Thursday, April 16, 2015

Confessing an Apology

I like neat tidy boxes.  I'm the chick that would put a label on everything.  Nice and clean.  No questions where it goes or how it fits.  I try and make life fit that way too.  In my head there is my personal life and my business.  They each have a perfect little box... OH if that box were a reality.

Today I have a confession to make.  In life and on this blog, I tend to try and keep things light, real for sure but definitely not heavy.  Today I have to be a bit on the heavy side.  I am a Christian.  I have never really said otherwise but I have never really been clear.  I have been thinking over this a lot recently and so I decided I should share.

(photo thanks to Board of Truth)

I never really came out before and stated either way because I thought: it is business.  For me that meant what I believe shouldn't affect you in our business so why should you know it.  The more I thought about it though I was keeping a large portion of who I am hidden from you and the whole point of this blog and my work is to let you see the real me and that includes God.  Also, my beliefs and relationship with God actively affects who I am and how I behave so how could that not affect my clients?  It was silly of me but OH to have those pretty little tidy boxes!

God is an active part of my life and to not tell you that is rather large truth to not be sharing.

Now please try and not put me in some weird camp of ______, you can fill that in with pretty much any stereo type you want.  If you have been reading my blog, have met me or had any other interaction with me: Who you saw and interacted with is me.  You just didn't know that that "Me" also included my relationship with God.

I want to make one thing very clear: I'm not a hater of anyone.

A huge part of what has made me who I am today is my relationship with God.  Much like my relationship with my husband or life experience changes you... only different.  LOL  Vague right?  Well I'd like to say "a girl's got to have her mystery" only it isn't that I'm not sure how to word the difference.  So simply put: communication deficiency limits my ability.
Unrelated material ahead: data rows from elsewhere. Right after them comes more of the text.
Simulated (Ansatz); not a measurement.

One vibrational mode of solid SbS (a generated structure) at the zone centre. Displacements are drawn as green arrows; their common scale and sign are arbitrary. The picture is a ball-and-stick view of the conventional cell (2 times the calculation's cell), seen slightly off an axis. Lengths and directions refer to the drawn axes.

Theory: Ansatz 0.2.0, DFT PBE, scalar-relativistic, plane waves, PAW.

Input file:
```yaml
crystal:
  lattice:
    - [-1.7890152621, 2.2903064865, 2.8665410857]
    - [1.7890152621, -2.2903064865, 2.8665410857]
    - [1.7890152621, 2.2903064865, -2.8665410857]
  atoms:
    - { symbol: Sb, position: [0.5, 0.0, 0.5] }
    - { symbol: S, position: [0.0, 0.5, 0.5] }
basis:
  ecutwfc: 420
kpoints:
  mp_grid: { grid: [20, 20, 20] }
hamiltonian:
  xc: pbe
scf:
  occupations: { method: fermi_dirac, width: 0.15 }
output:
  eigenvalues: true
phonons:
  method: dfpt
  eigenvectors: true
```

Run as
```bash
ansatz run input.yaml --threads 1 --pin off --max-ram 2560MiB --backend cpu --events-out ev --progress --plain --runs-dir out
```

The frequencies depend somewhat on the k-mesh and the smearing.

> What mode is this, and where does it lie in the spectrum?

So today I am wanted to be clear, completely honest and take a moment an apologize for being untruthful with you in the past.  Though it may not have been a stated lie it was definitely a lie of omission and for that I am greatly sorry.

If you have taken the time to ready this apology then thank you!  If you have any questions I'd love to answer them. If you'd simply like to talk that's awesome too.  If you want to grab a coffee and you won't judge the STUPIDLY large amount of sugar I will put in mine ever more grand!